(Reuters) - Belarusian President Alexander Lukashenko said that if any other country wanted to join a Russia-Belarus union there could be "nuclear weapons for everyone".
Russia moved ahead last week with a plan to deploy tactical nuclear weapons in Belarus, in the Kremlin's first deployment of such warheads outside Russia since the 1991 fall of the Soviet Union, spurring concerns in the West.
In an interview on Russia's state television late on Sunday, Lukashenko, President Vladimir Putin's staunchest ally among Russia's neighbours, said that it must be "strategically understood" that Minsk and Moscow have a unique chance to unite.
"No one is against Kazakhstan and other countries having the same close relations that we have with the Russian Federation," Lukashenko said. "If someone is worried ... (then) it is very simple: join in the Union State of Belarus and Russia. That's all: there will be nuclear weapons for everyone."
He added that it was his own view - not the view of Russia.
Russia and Belarus are formally part of a Union State, a borderless union and alliance between the two former Soviet republics.
Kazakh President Kassym-Jomart Tokayev, whose nation of 20 million people has close historical ties with Moscow but has refused to recognise Russia's annexation of parts of Ukraine, dismissed Lukashenko's invitation to join the union.
"I appreciated his joke," Tokayev's office quoted him as saying on Telegram, adding that Kazakhstan was already a member of a broader Russian-led trade bloc, the Eurasian Economic Union, so no further integration was necessary.
"As for nuclear weapons, we do not need them because we have joined the Nuclear Non-Proliferation Treaty and Comprehensive Nuclear-Test-Ban Treaty," he said in a remark which could be interpreted as a sting to Moscow and Minsk.
"We remain committed to our obligations under those international documents."

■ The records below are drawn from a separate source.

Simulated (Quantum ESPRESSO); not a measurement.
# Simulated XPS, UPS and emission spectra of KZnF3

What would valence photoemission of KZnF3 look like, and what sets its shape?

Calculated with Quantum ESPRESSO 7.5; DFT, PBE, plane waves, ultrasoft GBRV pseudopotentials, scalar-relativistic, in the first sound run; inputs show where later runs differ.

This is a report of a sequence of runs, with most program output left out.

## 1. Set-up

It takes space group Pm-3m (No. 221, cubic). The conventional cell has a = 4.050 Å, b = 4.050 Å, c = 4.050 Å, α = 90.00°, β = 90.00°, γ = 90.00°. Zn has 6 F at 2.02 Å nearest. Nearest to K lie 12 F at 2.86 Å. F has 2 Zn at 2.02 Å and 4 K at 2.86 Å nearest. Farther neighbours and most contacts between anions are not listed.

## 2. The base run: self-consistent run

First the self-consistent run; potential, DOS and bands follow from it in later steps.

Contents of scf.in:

Russia used the territory of Belarus as a launchpad for its invasion of their common neighbour Ukraine in February last year, and since then their military cooperation has intensified, with joint training exercises on Belarusian soil.
On Sunday, the Belarusian Defence Ministry said that another unit of the S-400 mobile, surface-to-air missile systems arrived from Moscow, with the systems to be ready for combat duty soon.